On Fri, Nov 11, 2011 at 3:24 PM, Florian Haas <[email protected]> wrote:
> Hi Russell,
>
> thanks again; more comments below.
>
> On 2011-11-11 20:55, Russell Bryant wrote:
>>>> asterisk -rx will help verify that the process isn't totally hosed for
>>>> some reason.  The specific command issued to Asterisk, "core show
>>>> uptime", is unlikely to help detect any additional type of error,
>>>> though.  One improvement would be "core show channels".  If just about
>>>> anything locks up inside of Asterisk, it's going to eventually
>>>> escalate to here, and will cause this command to fail.  The one major
>>>> caveat here is that it's not a command that should be run at a very
>>>> high frequency.
>>>
>>> Users would typically run this at an interval of 10-30 seconds. Is that
>>> too high a frequency?
>>
>> No.  I would be more concerned if it was once a second or less.
>
> OK. Now, please realize that Martin is our resident Asterisk expert and
> I only reviewed the RA, and I'm jumping in for him as he is recovering
> from a flu. Thus, please bear with me if this is a silly question: when
> we do "core show channels", should we just check if the commmand
> completes OK? Does it make sense to define a regex with the command
> output should (or should not) match? Or is this so specific to
> individual setups that the user had best define such a regex for themselves?

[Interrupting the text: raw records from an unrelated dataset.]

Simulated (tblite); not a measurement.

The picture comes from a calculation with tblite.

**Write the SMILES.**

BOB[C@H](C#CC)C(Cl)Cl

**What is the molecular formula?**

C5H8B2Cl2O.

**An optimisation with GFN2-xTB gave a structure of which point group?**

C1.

You could check the output.  The output probably won't change, but
it's certainly not guaranteed to.  Here is example output from my
"heavily loaded" personal system.

pbx*CLI> core show channels count
0 active channels
0 active calls
15 calls processed

>>>> There are additional things that would be interesting to consider, but
>>>> they get into technology specific health checks.  For example, if SIP
>>>> is being used, I would want to send it a simple SIP request (like
>>>> OPTIONS) to make sure it is responding.
>>>
>>> Which client binary would you suggest in using for that purpose?
>>
>> Another response said SIPp.  That's my first instinct, as well.  This
>> type of functionality would have to be optional for the resource
>> agent, though.
>
> Any other suggestions? We typically try to go with "standard" binaries
> as much as we can for monitoring, so users don't have to install
> relatively obscure packages just for being able to monitor resources
> (and we really _want_ them to monitor resources, obviously). And I
> notice that while SIPp is easily available on SourceForge, not too many
> distros seem to ship its binaries.

You're right that SIPp isn't packaged really, but it would have to be
an optional feature of the resource agent regarless of what utilities
it uses.  A little 'nc' based hack might work.  You wouldn't be able
to do any validation of the message, but all you really care about is
that a packet came back.  Another utility to look at is 'sipsak'.  I
see that on both Ubuntu and Fedora (those are the only ones I
checked).

> Besides, what if the PBX happens to
> be, say, an IAX only installation? Is there perhaps another test utility
> that you could suggest, preferably one whose binaries typically ship
> with Asterisk?

Right.  Or what if it's DAHDI only, or one of the other channel types
only.  SIP is just the most common.  Channel technology specific
checks would have to all be optional.  If someone was going to start
with one of them, SIP would be the most valuable.